Circuit Breaker: Client vs. Server Side?

Hi all,

I have a question regarding the design decision for Istio’s current circuit breaking strategy.

As far as I can see in the docs, the concrete circuit breaking behavior can be expressed as trafficPolicy inside the DestinationRule resource. This implies that properties such as maxConnections are expressed at the server-side (the destination). However, in most library-based white box approaches such as Netflix the conditions for opening the breaker are expressed on the client-side. On one hand the consequence of this strategy is that it is not possible (with Istio) to specify conditions specific to a specific client consuming the service. On the other hand, it is possible to reason on maxConnections from the service’s point of view with the server-side strategy.

The pattern described above does not only apply for circuit breaking but also for timeouts for example which are expressed in the virtual service (again server/service-side).
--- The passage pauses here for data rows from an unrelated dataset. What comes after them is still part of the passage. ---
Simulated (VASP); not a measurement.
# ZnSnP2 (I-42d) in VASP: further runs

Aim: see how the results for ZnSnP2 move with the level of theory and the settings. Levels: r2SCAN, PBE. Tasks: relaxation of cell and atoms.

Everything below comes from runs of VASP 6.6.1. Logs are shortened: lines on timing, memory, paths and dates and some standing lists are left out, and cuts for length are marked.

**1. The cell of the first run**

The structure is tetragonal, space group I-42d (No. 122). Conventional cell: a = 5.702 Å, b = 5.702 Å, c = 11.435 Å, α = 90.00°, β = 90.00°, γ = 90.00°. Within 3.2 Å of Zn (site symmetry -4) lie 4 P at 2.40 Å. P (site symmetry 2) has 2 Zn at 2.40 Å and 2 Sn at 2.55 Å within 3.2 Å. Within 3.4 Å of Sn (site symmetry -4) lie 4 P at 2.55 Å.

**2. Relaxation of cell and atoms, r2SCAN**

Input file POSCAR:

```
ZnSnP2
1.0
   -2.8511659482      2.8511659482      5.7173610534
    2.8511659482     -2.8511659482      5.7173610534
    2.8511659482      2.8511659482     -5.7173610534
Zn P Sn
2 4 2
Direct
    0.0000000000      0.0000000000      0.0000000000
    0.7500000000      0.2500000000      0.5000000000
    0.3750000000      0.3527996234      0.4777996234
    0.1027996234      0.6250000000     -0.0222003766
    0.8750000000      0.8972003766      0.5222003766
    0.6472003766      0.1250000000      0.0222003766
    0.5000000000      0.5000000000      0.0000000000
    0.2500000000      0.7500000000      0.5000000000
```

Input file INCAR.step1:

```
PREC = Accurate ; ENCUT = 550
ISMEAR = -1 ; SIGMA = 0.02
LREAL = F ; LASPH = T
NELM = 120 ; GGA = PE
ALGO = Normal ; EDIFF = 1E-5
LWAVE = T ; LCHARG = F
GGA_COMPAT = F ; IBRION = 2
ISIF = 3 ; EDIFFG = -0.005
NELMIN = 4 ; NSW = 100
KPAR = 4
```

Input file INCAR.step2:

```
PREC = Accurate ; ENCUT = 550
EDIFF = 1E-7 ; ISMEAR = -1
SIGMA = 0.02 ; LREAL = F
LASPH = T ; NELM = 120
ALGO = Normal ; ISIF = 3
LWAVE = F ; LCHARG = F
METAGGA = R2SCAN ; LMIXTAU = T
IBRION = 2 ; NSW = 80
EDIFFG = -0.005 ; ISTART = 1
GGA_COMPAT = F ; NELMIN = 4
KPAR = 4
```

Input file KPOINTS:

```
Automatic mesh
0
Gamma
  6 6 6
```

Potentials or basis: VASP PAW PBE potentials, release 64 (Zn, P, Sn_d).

Based on those observations, would it make sense to extend Istio to express properties or constraints not only for destinations (DestinationRule) but also for sources (SourceRule?) or even a more powerful ruleset where I could have selectors based on destination AND source? What do you think?

Thanks,

Benjamin

1 Like

From playing around with it in the past, if you set max connections: 5 and have 10 clients, your server will get 50 connections to it total.

The Destination works on client side @Benjamin_Schmeling

@hzxuzhonghu In SDK usage, each client’s config is different, such as the circuit breakers params or connection pool params. Although destinationrule works on the client side, the destinationrule is server oriented and is designed to be a generic configuration. If clients use different config, one subset needs to be created for each client, while the labels are all the same. so i don’t think destinationrule is designed for this scene.

IMHO making client site circuit-breaking is not good approach. It doesn’t fully protect service. If we implement the CB on each endpoint (at server-side) independently, and we will have metrics on current load it will much better. All CB’s I know uses errors, and/or probably responsetime. If server returns error or connection unpredictable closed, it is quite probably that just our request has just caused server problem (overload them, consmed too much memory, or even crashed).